At the time of writing I am sitting in the back row of a lecture room in Oxford at a conference of the Early English Books Online Text Creation Partnership (EEBO TCP). Follow on Twitter: #eebotcp.
The Text Creation Partnership is a text-searchable database developed from the Early English Books Online database, making it possible for the first time to get a fairly accurate idea of the frequency and distribution of lexical items and expressions. I make extensive use of this database in my own work. For example, there is an entire section on the satirical use of the expression “pleasant spectacle” to describe a scene of suffering or atrocity; before TCP putting together a set of collocations like this would have taken years, and I would not have been able to write the book in its present form without access to this database.

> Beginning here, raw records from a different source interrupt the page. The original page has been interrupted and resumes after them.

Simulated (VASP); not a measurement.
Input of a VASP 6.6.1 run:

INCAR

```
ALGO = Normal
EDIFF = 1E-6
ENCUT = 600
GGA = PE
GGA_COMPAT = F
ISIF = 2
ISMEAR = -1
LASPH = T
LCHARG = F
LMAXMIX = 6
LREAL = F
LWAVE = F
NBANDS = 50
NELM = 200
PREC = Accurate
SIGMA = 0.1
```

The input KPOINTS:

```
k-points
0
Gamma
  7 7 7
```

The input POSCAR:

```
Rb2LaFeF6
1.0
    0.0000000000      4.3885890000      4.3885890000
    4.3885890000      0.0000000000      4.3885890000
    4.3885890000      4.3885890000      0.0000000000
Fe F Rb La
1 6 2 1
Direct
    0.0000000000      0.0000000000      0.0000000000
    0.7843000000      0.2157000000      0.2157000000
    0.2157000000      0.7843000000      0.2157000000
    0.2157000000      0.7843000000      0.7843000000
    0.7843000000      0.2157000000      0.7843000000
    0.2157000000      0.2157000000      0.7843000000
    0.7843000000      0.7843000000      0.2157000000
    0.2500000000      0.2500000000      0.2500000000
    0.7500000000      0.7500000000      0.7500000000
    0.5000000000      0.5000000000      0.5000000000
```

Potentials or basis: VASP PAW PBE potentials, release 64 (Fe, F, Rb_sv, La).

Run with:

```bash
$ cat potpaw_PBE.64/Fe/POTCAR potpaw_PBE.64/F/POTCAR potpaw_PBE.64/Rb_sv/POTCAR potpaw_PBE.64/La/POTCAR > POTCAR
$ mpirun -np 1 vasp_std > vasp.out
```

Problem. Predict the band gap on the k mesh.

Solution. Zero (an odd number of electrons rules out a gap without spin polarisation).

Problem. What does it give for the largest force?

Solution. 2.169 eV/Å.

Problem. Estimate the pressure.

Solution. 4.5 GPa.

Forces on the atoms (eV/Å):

I came hoping to learn a bit more about the technical side of the interpretation of statistics. For example, if there is an increase in the occurrence of a particular usage during the last twenty years of the seventeenth century, how should we allow for the increase in the number of publications during this period? To make it more complicated, suppose the occurrences mainly occur in a particular genre (such as devotional literature). To evaluate the significance of these occurrences we would need to know whether publications within that particular genre have increased or not.
EEBO TCP makes possible the analysis of patterns across a range of text. The challenge is, how to draw valid inferences from the range of information the TCP makes available.